Speaker
Description
Understanding how solar wind parameters control ionospheric structure remains a fundamental challenge in space weather prediction. This study applies unsupervised machine learning techniques to analyse EISCAT Svalbard radar observations (1998-2023) during winter months, revealing unexpected hierarchies in solar wind-ionosphere coupling.
K-means clustering with UMAP dimensionality reduction were employed to identify distinct ionospheric regimes across four regions: auroral oval, cusp aurora, polar cap, and high electric fields. Statistical significance of solar wind parameter effects was quantified using Kruskal-Wallis tests with effect size calculations (η²). Seven solar wind parameters were analysed: temperature (T), velocity (V), density (N), pressure (P), plasma beta, Mach number, and Akasofu epsilon.
Key findings suggest a potential shift in understanding solar wind control mechanisms. Solar wind temperature appears as the dominant driver across all ionospheric regions, with remarkably large effect sizes (η² = 0.41-0.97). This represents 41-97% of the variance in ionospheric clustering patterns, substantially exceeding traditional parameters. The hierarchy generally follows: T > V > P/N > Akasofu epsilon.

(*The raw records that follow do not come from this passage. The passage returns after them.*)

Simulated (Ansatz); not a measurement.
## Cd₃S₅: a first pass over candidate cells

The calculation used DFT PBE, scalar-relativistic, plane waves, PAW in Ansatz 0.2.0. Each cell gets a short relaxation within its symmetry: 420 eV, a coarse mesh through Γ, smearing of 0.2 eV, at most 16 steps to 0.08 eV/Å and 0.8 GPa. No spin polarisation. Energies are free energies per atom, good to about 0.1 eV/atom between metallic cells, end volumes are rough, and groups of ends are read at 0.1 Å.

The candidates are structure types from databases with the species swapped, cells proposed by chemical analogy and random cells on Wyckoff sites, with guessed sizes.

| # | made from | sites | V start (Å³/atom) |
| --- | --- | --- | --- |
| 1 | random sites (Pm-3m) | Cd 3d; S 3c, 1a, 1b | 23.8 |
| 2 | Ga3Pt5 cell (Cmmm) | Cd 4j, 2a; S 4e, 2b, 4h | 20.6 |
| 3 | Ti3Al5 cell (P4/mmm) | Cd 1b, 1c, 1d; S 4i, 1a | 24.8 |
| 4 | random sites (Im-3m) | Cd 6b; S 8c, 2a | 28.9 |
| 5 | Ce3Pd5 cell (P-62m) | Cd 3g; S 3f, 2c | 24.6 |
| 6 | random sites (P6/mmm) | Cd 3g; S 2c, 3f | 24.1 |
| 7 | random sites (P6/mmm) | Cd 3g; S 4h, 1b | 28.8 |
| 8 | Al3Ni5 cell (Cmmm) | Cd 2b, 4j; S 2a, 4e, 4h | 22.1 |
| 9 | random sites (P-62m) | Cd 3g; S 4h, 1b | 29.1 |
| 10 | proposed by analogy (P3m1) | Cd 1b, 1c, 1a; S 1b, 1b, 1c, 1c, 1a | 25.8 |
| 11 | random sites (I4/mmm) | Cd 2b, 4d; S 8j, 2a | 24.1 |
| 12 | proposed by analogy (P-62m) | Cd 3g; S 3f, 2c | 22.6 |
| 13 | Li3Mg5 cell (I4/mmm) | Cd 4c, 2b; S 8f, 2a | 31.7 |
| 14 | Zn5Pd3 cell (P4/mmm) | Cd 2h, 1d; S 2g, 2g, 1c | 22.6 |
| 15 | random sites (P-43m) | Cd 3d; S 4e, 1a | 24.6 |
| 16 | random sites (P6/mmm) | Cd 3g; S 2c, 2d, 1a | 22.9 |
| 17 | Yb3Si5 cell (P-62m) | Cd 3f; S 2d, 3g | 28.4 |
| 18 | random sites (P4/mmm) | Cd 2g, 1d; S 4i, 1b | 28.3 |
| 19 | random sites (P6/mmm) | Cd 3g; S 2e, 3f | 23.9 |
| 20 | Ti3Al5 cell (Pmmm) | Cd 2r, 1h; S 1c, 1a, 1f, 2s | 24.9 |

Regional variations indicate distinct statistical sensitivities to solar wind parameters. High electric field regions show extreme temperature sensitivity (η² = 0.88-0.93). The polar cap exhibits the strongest sensitivity to solar wind density variations (N: η² = 0.10), possibly indicating direct statistical control by basic plasma parameters. The auroral oval shows balanced sensitivity to multiple solar wind parameters (T, V, P all significant), while the cusp aurora demonstrates intermediate parameter dependencies between the polar cap and oval regions.
Surprisingly, the Akasofu epsilon parameter ranks 4th-6th in importance (η² = 0.02-0.11), significantly below basic plasma parameters. This might suggest that local polar ionospheric structuring responds more directly to solar wind plasma properties than to integrated energy coupling functions designed for global auroral activity.
The dominance of temperature possibly indicates that solar wind structures (CMEs, corotating interaction regions) might be the primary drivers of polar ionospheric variability. High-temperature periods correlate with compressed plasma carrying enhanced magnetic field strength, driving stronger magnetosphere-ionosphere coupling than steady-state solar wind conditions.
Implications for space weather encompass multiple areas. Temperature-based forecasting may provide superior polar ionospheric predictions compared to traditional approaches. Conventional velocity and magnetic field coupling functions may underestimate structured solar wind impacts on polar regions. Regional ionospheric responses require differentiated modelling approaches that account for local coupling physics rather than global parameterizations. Single-point polar observations capture different physics than global auroral indices, suggesting complementary rather than redundant measurement strategies.
This analysis demonstrates that machine learning approaches might reveal hidden parameter hierarchies in complex space physics datasets. The unexpected dominance of solar wind temperature challenges conventional wisdom about solar wind-ionosphere coupling and suggests new avenues for improving space weather models in polar regions.
Future work will extend this analysis to different seasons and magnetic local times, and try to understand how temperature-based forecasting models compare against traditional approaches for operational space weather prediction.